We don't usually add this test in to our check calls; why are you adding it here?

98 ↗(On Diff #94969)

Might as well make this a reference rather than a pointer (simplifies code elsewhere).

100–104 ↗(On Diff #94969)

Formatting (I would recommend running clang-format over the patch).

109–111 ↗(On Diff #94969)

I'm not certain what types are being used here. Can you turn AllVectorVarRefs into something with an explicit type so that I can know what Ref's type is?

117 ↗(On Diff #94969)

identified -> identify

clang-tidy/performance/InefficientVectorOperationCheck.h
20 ↗(On Diff #94969)

Drop the hyphen in for loops.

docs/clang-tidy/checks/performance-inefficient-vector-operation.rst
7 ↗(On Diff #94969)

The docs should talk more about the limitations of the check (like how many statements it can contain, etc).
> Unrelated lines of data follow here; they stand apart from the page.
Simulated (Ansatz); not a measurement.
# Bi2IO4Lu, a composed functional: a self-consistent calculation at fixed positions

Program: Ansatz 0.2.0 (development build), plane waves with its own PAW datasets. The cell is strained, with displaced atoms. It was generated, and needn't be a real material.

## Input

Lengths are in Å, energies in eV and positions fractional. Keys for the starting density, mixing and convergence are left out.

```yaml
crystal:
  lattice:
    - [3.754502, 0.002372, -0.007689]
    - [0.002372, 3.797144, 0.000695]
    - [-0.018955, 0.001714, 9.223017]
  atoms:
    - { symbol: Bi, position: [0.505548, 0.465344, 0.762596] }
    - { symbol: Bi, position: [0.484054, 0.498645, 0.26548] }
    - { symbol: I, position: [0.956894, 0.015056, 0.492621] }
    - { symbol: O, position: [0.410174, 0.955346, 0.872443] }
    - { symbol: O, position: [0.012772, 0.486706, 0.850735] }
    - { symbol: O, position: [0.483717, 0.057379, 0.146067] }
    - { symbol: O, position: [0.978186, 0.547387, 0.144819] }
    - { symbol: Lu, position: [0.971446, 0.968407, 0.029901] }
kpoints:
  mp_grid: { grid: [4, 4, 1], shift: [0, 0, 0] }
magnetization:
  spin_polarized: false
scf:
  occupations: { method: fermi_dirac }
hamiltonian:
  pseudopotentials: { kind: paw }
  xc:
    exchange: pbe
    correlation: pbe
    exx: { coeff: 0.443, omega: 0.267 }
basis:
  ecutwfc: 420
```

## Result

hokein updated this revision to Diff 95174.Apr 13 2017, 11:16 AM
hokein marked 11 inline comments as done.

Address review comments.

Thanks for the comments.

clang-tidy/performance/InefficientVectorOperationCheck.cpp
81 ↗(On Diff #94969)

We could support other comparisons in the future. I think it is a good start to just support < in the first version as < usage happens more frequently than other comparisons.

Added a fixme.

83 ↗(On Diff #94969)

Good point. It will copy the expr "i+1" to "reserve" parameter. This kind of case should not be existed, but it is safer to filter out this case.

95–96 ↗(On Diff #94969)

It will prevent some unexpected things happened when the translation unit fails to compile.

We had a few experiences before. We encountered some misbehavior of some checks (e.g. https://reviews.llvm.org/rL294578) with a non-compilable TU, and then we added this statement to avoid the misbehavior.

aaron.ballman added inline comments.Apr 13 2017, 1:54 PM
clang-tidy/performance/InefficientVectorOperationCheck.cpp
95–96 ↗(On Diff #94969)

I think that this should be moved up into whatever layer calls check(), because it does not seem like the checks are actually valid if the TU has had a fatal error. However, that doesn't have to be part of this patch.

109–111 ↗(On Diff #94969)

I may not have been clear -- I don't mean that the variable name should contain type information, I mean that the type should not be automatically deduced. We only use auto when the type is spelled explicitly in the initialization or is otherwise obvious from context (like range-based for loops).

hokein updated this revision to Diff 95269.Apr 13 2017, 10:23 PM
hokein marked an inline comment as done.

Explicit the type.

clang-tidy/performance/InefficientVectorOperationCheck.cpp
109–111 ↗(On Diff #94969)

I'd prefer to use auto to initialize AllVectorVarRefExprs, as its type is SmallPtrSet<const DeclRefExpr *, 16>, which is a long and noisy name. Using auto can increases readability here.

aaron.ballman added inline comments.Apr 14 2017, 11:47 AM
clang-tidy/performance/InefficientVectorOperationCheck.cpp
116 ↗(On Diff #95269)

Formatting (and you can use auto here once you correct the type above).

109–111 ↗(On Diff #94969)

It doesn't increase readability when someone reviewing the code has no idea what types are involved and has to ask you for clarification. auto should only be used when the type is obvious from the context or spelling the type is *really* noisy. A single level of template goop is a very small amount of noise.

hokein updated this revision to Diff 95338.Apr 14 2017, 1:07 PM
hokein marked 2 inline comments as done.

Address remaining comments.

This revision is now accepted and ready to land.Apr 15 2017, 6:04 AM
This revision was automatically updated to reflect the committed changes.

@alexfh, I'm submitting the patch now. If you have following comments, I'm happy to address them afterwards.

Does it work for targeting msvc?
See also; http://bb.pgr.jp/builders/test-clang-tools-msc-x64-on-i686-linux-RA/builds/1043

Appeased in r300545. Would it be happier if it worked with "-target x86_64-win32"?

@chapuni, thanks for the workaround. It makes sense to make it work for targeting msvc. Will fix it in a follow-up.

alexfh edited edge metadata.Apr 18 2017, 10:27 AM

Awesome, thanks! A few late comments inline.

clang-tools-extra/trunk/clang-tidy/performance/InefficientVectorOperationCheck.cpp
56

It might make sense to make the list of types configurable to support custom vector-like types.

65

Loops with emplace_back would suffer from the same issue.

131

No need to namespace-qualify StringRef and Lexer.

133

Actual LangOptions should be used instead of a default-constructed instance. Same below.

143

Please remove the trailing period.